Mark wasn't like any other pilot I have ever flown with before. He took more pictures than I did. He had this camera with a lens on it about two feet long sitting on his lap the whole time he was flying the plane. He would fly the plane at all angles and positions to get the shot he wanted, roll down the window and then snap away. And if he didn't get the shot he wanted he would circle back around and try again. Sometimes we got so close to the sides of the mountains I thought the wings were going to scrape. I thought I had died and gone to heaven. We all loved every minute of it.
Like I said it was over a three hour flight in very tight confined space inside the small plane but there was never a dull moment and that time passed really quickly.
Below we are flying over Lake Iliamna, the largest lake in Alaska.
Next we made our water landing on Naknek Lake in Katmai National Park.
Below is me in front of the plane at Katmai National Park. When we got to the park we had to go through a briefing with the park rangers on bear safety before we were allowed to leave the camp. After the briefing Mark went back to the plane to service it for the flight back and the rest of us hit the trail to Brooks Falls. You have probably seen pictures of bears standing in a waterfall catching salmon as they jump the falls swimming up stream to spawn. Well, this is that place.

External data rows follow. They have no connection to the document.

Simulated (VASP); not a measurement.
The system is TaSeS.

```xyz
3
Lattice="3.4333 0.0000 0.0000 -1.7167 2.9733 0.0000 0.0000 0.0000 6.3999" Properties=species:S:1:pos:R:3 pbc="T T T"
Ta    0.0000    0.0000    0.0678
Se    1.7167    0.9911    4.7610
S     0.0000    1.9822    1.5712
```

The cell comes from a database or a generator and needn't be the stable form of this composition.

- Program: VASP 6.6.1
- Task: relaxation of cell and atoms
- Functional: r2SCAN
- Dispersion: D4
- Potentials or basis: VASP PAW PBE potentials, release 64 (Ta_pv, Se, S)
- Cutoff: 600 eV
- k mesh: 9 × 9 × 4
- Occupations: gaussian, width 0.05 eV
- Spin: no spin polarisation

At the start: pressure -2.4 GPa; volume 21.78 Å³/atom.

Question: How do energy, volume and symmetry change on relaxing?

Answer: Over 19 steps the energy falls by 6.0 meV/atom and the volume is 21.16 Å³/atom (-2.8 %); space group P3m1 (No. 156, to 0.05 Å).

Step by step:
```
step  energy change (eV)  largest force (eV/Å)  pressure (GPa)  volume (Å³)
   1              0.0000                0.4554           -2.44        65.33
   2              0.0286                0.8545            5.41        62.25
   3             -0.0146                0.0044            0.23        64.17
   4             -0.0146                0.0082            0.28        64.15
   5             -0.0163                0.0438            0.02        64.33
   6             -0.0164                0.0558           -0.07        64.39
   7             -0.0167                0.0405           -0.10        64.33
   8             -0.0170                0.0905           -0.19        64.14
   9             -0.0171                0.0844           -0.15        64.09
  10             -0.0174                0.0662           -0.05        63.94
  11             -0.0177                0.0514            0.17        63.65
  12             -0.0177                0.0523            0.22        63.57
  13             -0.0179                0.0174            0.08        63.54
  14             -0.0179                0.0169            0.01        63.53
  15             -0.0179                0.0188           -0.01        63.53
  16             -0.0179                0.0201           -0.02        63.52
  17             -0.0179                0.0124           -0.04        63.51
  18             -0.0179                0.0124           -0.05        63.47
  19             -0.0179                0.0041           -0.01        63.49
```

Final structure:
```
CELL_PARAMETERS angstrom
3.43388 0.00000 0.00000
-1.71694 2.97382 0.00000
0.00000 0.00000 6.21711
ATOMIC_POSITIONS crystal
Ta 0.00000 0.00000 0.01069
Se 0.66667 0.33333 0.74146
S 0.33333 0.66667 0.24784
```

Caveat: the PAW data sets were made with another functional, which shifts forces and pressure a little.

Below is me and a couple from Australia that I spent a lot of the day with. It was about a mile and a half walk up to the falls. We were all a little nervous at first waking up the trail knowing a bear could come out of the woods at anytime time. This wasn't a guided walk either. It was just the five of us. And we knew there had been plenty of bears on the trail because we saw plenty of evidence that bears really do shit in the woods.
We got up to the falls safely but to our disappointment there were no bears up there at all. The salmon were just starting their run and there weren't that many of them yet. No fish, no bears. We stayed up there about a half hour or so and still no bears. We talked to a park ranger that was stationed at the viewing platform and he said they were seeing more bears at the lower viewing platform way back at the beginning of the trail. So we started to hike back down the trail. Just as we started back there came Mark, our pilot, lugging that huge camera and a tripod. We told him that there were no bears so he headed back down the trail with us to the lower station.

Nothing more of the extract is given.